Let's break down a busy week in the NBA in this edition of Questions That Need Answers.
Trae Young and LaMelo Ball are the biggest surprise omissions from the All-Star lists. But are they?
Young’s raw numbers stand out: 22.5 points, 11.4 assists—almost identical to Magic Johnson’s points and assists in his last MVP season in 1990. But that shows you how numbers lie. Ha!
Young’s shooting has dipped to 40 percent and his 3-point shooting is at 34 percent. Those numbers are well below his career marks and his field-goal shooting is a career worst. The advanced stats aren’t too kind to him, either, which doesn’t give him much of a case to be among the 24 best who’ll play at All-Star. He has moments that are electrifying, like rolling the dice at Madison Square Garden, but the nightly showings don’t support consistency or efficiency from him.

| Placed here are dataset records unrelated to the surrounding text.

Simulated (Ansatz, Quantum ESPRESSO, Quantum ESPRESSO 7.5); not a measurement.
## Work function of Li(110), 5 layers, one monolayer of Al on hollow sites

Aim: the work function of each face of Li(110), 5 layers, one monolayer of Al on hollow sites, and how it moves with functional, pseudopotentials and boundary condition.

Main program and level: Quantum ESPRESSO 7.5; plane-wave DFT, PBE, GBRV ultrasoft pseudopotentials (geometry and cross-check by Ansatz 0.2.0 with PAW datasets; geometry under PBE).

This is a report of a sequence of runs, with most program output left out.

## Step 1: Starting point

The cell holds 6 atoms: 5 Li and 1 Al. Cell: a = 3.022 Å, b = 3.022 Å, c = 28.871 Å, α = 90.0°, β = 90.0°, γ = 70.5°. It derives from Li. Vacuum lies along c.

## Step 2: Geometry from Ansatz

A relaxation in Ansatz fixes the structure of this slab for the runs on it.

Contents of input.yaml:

Knick killer Reggie Miller is a Hall of Famer but only played in five All-Star games in 18 years. The position was crowded during his era and that seems to be the case for Young with the guards in the East, and even Tyrese Maxey might’ve been taken over him among the players who aren’t All-Stars.
For Ball, nobody believes in his numbers having any real impact on winning because Charlotte is dreadful.
Now would they be great if the NBA had a serious All-Star Game? Of course. They’re entertaining, but I wouldn’t say worthy.
Commissioner Adam Silver raised the idea of the NBA going to 10-minute quarters as opposed to 12 minutes. Should that happen?
There’s multiple things at work here. First, Silver was responding to a question from radio host Dan Patrick, who asked about the “wildest” change he would consider. Now, Silver did say he is a “fan” of 10-minute quarters and talked about the international game having it that way, but there’s nothing he said that suggests anything imminent is coming to the competition committee for a vote — which I hope would get struck down by Thor’s hammer because it’s ridiculous.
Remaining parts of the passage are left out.